‘Take away this ball and chain…’

Mike Ness of Social Distortion wrote ‘Ball and Chain’ in 1987, and has described the song as a ‘hard luck story’. For Ness, his ‘ball and chain’ was heroin addition, although when asked about the lyrics he said an individual’s ‘ball and chain’ may take many forms. Mine is living in the past.

Thoughts from my past constantly intrude into the present, and it’s not the memories of good times that push their way to the forefront of my mind. When I sleep, my subconscious also returns to the past, where recurring dreams place me back in my old job, old life, old struggles and old regrets.

‘I’m sick, and I’m tired, and I can’t take any more pain’

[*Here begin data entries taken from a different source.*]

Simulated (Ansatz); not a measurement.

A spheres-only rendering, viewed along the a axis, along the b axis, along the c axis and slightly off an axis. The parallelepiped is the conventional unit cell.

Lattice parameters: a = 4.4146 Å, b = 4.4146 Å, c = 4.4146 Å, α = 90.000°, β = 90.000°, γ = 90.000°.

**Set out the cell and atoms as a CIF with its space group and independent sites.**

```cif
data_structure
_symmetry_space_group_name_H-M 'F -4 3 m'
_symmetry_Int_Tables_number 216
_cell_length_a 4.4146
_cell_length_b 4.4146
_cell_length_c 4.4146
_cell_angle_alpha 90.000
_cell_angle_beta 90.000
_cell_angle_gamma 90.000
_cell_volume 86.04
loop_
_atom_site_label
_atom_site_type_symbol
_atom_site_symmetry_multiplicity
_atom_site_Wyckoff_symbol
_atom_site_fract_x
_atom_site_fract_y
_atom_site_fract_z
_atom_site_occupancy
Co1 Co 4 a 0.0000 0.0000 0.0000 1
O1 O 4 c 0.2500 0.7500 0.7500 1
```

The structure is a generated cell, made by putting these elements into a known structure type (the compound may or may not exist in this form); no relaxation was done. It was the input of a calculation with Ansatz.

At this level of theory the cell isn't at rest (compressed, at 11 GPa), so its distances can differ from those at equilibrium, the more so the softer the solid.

Now I can hear the well-meaning enlightened say ‘you just have to be present, you have to live in the moment’ and truisms like ‘you can’t change the past’ and ‘you just have to let go’. Yes, I know. I know all these things are true. However it isn’t that easy. Try telling an addict to give up their poison and see how far it gets you.

Waking distractions, and particularly new experiences, help keep the past from overwhelming the present. Leaving New Zealand after a seven-month Corona-enforced layover, finally free to kick-start my odyssey again, has definitely helped. However the quiet, unguarded moments still bring unease.

‘Wherever I have gone, I would always find myself there, you can run all your life, but not go anywhere’

Perhaps my travels will help me put the past away for good. Or maybe when I stop I will be drawn back again to fight long lost battles, relive mistakes, and be sentenced by the one who judges me the hardest: myself.

‘Take away, take away, never to return again…take away this ball and chain.’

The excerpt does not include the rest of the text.